Ask HN: What info would you web scrape in 2020?

PaulHoule · on Jan 15, 2020

For 2020 I'd like to get the web browser out of my life as much as possible, that is, motivated by this work I've done

https://ontology2.com/essays/HackerNewsForHackers/ https://ontology2.com/essays/ClassifyingHackerNewsArticles/

I'd like to crawl a large number of sites that have quality articles, for instance

https://voxeu.org/ https://www.anandtech.com/

and put them through a workflow where I never see an article more than once, things get classified, etc.

One major issue I have is ads. In 2020 it is not just a matter of ads getting in the way of content, but rather ads getting in the way of ads. That voxeu site doesn't have ads, but it does abuse Javascript in such a way that the back button really works wrong.

The web is breaking down to the extent that I'd really like to filter the junk out and have an order-of-magnitude better interface.

tiburon · on Jan 15, 2020

@PaulHoule Thanks for sharing your research paper and classifier, It is interesting. I've question though which I found while going through the top 200 articles picked in your algorithm, would it not be a more efficient classifier if you have the data from all those shared links instead of just the titles or some meta data, like if you would have the web pages crawled and scraped all at once to feed the classifier in realtime, would not that bring more accurate results?

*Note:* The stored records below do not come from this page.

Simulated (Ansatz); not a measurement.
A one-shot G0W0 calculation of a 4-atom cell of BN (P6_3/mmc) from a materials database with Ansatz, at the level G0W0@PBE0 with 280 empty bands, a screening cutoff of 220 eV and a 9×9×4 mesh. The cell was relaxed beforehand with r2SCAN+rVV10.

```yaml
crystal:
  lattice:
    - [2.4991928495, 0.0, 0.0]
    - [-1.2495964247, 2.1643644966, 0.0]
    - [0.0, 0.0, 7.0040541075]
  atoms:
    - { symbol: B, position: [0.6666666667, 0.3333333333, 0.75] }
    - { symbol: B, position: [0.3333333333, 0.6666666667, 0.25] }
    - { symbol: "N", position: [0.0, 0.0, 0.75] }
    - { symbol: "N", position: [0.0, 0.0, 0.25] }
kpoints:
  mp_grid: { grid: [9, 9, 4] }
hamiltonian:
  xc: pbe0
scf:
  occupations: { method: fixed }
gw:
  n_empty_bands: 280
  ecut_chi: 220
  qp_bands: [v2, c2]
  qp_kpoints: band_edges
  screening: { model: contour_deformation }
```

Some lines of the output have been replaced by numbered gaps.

I totally agree about ads in ads, what solution do you think can work at scale for those?

tiburon · on Jan 15, 2020

@PaulHoule i've seen in the conclusion of your research that you are pointing to classifying to the content of those webpages behind the links, so I guess you are working on it. I think there will be a great improvement on how the classifier works if you have more content to analyse.

PaulHoule · on Jan 16, 2020

Check my profile and send me an email and I'd be glad to talk more.

Here is the progress I've made since then.

After I did that project I spent a year working on text analysis tools for somebody else. Then I was looking for a new job and I made a new version of that software to scrape 1000's of job listings and do a similar classification based on the whole text of job listings which are usually a few paragraphs.

That software has a much better user interface than the old software for adding labels and it's designed to handle "workflow" tasks that have some human and some automated elements.

If I do more work in this area I will probably build on that code. Personally I think the framework for getting training data and putting the model to work is more important than the model itself. (That said, with a good document embedding I think you could get good results with less training data)

kristianp · on Jan 15, 2020

I'm toying with scraping a certain type of product listing and running classifiers to help users find the product they want.

It sounds like you're building a scraping service and looking for clients.

tiburon · on Jan 15, 2020

@kristianp thanks for the input, I am simply looking for ideas, my initiative is clear about that. Can you give an example in real world about how would a user benefit from a product classifier, are not those existing since long in the market?